29th January - 3rd February 2017
The PROCASUR Corporation in the last three years of work in the ESA (East and Southern Africa) Region has achieved a long experience and knowledge on the promotion of Learning Routes (LRs) related to land tenure and governance, natural resources management (NRM), Value Chain Development (VCD) and Climate Change Adaptation (CCA).
In this context, PROCASUR has also provided technical support to various initiatives whose results are being seen all through the region, particularly in Sudan and in Kenya. In February 2012, the learning route concept was piloted in Kenya with the collaboration of the International Fund of Agricultural Development (IFAD)’s Near East, North Africa and Europe (NEN) Division with a view of filling in knowledge gaps on livestock marketing systems and management. The LearningRoute: “Innovative Livestock Marketing from Northern to Eastern Africa” main objective was to provide smallholder producers with the tools to access markets information and to identify value chain upgrading opportunities in the livestock sector.

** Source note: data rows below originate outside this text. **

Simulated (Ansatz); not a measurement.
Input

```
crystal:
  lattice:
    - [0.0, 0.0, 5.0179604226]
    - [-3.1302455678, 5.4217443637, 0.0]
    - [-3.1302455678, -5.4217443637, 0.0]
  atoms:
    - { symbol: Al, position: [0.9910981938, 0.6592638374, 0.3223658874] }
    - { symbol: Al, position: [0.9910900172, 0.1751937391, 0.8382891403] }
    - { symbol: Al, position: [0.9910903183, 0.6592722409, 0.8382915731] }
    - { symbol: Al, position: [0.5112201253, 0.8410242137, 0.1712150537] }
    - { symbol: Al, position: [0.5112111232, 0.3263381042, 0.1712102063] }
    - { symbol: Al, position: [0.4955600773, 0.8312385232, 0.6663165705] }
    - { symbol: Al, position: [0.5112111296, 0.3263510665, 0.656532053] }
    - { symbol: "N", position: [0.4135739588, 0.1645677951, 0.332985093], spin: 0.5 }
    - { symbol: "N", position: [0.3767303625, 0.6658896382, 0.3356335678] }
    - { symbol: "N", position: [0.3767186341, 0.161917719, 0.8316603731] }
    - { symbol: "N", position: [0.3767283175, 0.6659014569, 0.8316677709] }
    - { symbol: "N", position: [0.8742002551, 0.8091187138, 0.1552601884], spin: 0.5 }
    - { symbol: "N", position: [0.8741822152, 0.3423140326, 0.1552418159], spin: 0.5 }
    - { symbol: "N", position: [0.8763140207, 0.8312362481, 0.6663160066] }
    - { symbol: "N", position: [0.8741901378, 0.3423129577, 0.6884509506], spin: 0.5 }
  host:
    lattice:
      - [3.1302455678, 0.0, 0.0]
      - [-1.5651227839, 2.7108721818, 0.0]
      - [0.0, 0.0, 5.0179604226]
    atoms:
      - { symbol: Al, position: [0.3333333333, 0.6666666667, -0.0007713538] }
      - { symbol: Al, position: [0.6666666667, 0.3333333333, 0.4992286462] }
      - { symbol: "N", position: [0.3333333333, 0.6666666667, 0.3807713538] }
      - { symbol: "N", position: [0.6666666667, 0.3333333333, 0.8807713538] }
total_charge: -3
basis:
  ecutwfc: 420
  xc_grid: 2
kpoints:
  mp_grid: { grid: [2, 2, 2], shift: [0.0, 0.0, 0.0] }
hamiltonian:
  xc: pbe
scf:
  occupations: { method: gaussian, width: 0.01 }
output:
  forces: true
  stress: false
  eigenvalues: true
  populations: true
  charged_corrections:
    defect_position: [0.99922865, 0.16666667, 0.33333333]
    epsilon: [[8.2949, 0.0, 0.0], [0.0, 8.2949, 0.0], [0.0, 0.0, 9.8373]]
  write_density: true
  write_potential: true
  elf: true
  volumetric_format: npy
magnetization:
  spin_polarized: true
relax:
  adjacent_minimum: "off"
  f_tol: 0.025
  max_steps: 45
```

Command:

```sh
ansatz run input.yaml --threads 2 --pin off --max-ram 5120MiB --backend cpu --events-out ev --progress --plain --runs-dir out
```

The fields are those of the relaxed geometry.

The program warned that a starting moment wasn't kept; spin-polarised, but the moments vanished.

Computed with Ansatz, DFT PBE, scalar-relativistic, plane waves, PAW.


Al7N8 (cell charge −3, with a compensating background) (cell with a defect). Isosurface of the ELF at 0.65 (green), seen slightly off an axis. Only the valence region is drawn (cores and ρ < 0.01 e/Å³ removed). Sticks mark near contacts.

This learning route was conducted under the broader objective of “improving project performance and effectiveness on the Livestock Marketing system and management”. The exercise was done within the confines of IFAD projects with a grant from the Near East, North Africa and Europe Division (NEN). The grant project served a three-fold purpose: (i.) for IFAD-supported projects in Sudan to fill knowledge gaps on livestock marketing systems and management; (ii.) for the Near East, North Africa and Europe Division (NEN) to introduce Learning Routes as a new methodology and a learning tool that could be replicated in the future with IFAD operations in the region; and (iii.) to foster cross-regional collaboration and knowledge exchange between IFAD-supported projects and partners.
Four years down the line, the impact of the learning can be seen and has been reported. In the context of the Butana Integrated Rural Development Project (BIRDP) project there has been the implementation of the Tamboul slaughterhouse plan as designed by BIRDP participants who participated in the learning route on livestock marketing in Kenya (2012) particularly drawing their innovations from the Keekonyokie Slaughterhouse in Kiserian, Kenya.
Within this framework, PROCASUR has been invited to lead the visit of BIRDP project staff members to the Keekonyokie Slaughterhouse Case Study in Kenya utilizing its expertise to develop the design, development and implementation of one (1) Learning Activity in Kenya to benefit the BIRDP staff and other identified key stakeholders.
The key learning points in the case of the Keekonyokie Slaughterhouse in Kiserian, Kenya are three; first (a) the organization and management of the business through a commitment across several aspects of the value chain; secondly (b) the diversification of activities through the production of Biogas from waste; and thirdly (c) the environmental concern of the business, which engaged in the promotion of a holistic approach to cattle grazing, thus contributing to rejuvenating the surrounding lands and to protecting pastoralist families from the effects of drought.
These items make Keekonyokie a very interesting case to observe for participants to the Learning Route; at the same time, being a host for the Route improved the capacity of the slaughterhouse to acquire proper knowledge management tools useful to replicate the initiative in other contexts. The interaction among the participants to the Route and the different stakeholders in the slaughterhouse will also be addressed, as well as the evolution of their activities during the four years following the Learning Route.
The Keekonyokie case study will certainly present the participants with a menu of options for both learning and practicing. The case will address a combination of the traditional governance system in the context of sustainable rangelands management which appreciate the changing policy and governance structures. It will also show case the possibilities of communities diversifying livelihood opportunities to reduce pressure on one system which is pastoralism. Private ownership of the slaughterhouse vis a vis linkages with government support through inspection and transport; biogas innovation that converts the waste into energy/ enterprise and proper coordination with various value chain actors (producers, traders, butchers etc) will also be elaborated. The participants will be exposed to market access systems in the livestock value chain and on how to improve infrastructure, increase prices for producers and the construction of hygienic slaughterhouses. It is thus envisaged this Learning Activity will be beneficial and present opportunities for replication in Sudan particularly in the Tamboul Slaughterhouse.